COEUR d'ALENE - For those craving a taste of Kazakhstan on Saturday, perhaps some baursaki, Lakes Magnet Middle School had it.

"(Baursaki) is made at parties and for big festivals and events," said Lakes math teacher Keri Wendt. "It's just got milk and flour, (and) it's basically a fry bread."

It was only appropriate to have some of it at this year's fourth annual Multicultural Faire at the school.

Wendt taught at an international school in Kazakhstan two years ago, and she said the people there always greet their friends with food.

Dave Eubanks, a retired Lakes teacher and founder and organizer of the annual fair, said this was the first year visitors could learn about Kazakhstan. South Africa and New Zealand also had booths for the first time.

Kristin Odenthal, a sixth-grade teacher at Lakes, didn't have any vuswa to offer hungry visitors to the South Africa booth. But having spent two years working in the country for the Peace Corps, she was able to serve up plenty of information about the country.

"The people are just amazingly friendly," she said. "The kids wanted to learn. I was in a classroom where there were like 70 kids. They'd be sitting on cardboard boxes, and you wouldn't hear a peep out of them. They would be looking straight up at the teacher wanting to learn."
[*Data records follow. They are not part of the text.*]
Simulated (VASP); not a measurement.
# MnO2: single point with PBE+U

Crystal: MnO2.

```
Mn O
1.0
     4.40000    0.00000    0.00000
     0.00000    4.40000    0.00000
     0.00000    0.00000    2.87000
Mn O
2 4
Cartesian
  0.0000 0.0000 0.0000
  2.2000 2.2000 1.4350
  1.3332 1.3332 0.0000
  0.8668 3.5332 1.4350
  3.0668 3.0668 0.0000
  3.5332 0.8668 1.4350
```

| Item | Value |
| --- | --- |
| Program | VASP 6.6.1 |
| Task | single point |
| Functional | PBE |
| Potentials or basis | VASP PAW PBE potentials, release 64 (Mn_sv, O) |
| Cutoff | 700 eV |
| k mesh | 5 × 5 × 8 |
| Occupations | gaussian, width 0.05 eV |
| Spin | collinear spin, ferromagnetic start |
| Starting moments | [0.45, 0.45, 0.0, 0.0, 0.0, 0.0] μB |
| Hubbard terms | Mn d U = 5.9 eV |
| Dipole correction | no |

She helped teachers there, working at seven primary schools.

At her booth she also was showing off beadwork done by women in a village she was in.

Lakes sixth-grade teacher Lisa Barnett had the New Zealand booth. She was a student teacher in New Zealand last year.

"I was living in the north island," she said. "Some of the things I learned about was the Maori culture - they are the natives that live there."

Her New Zealand displays included Maori poi balls, a traditional dance tool; a rugby ball from the national team, the All Blacks; some works by New Zealand artists and some books.

"It's known as an adrenaline junkie place," Barnett said.

The Multicultural Faire was a celebration of different cultures, bringing people from throughout North Idaho together to share music, food, clothing, crafts, dance and folklore.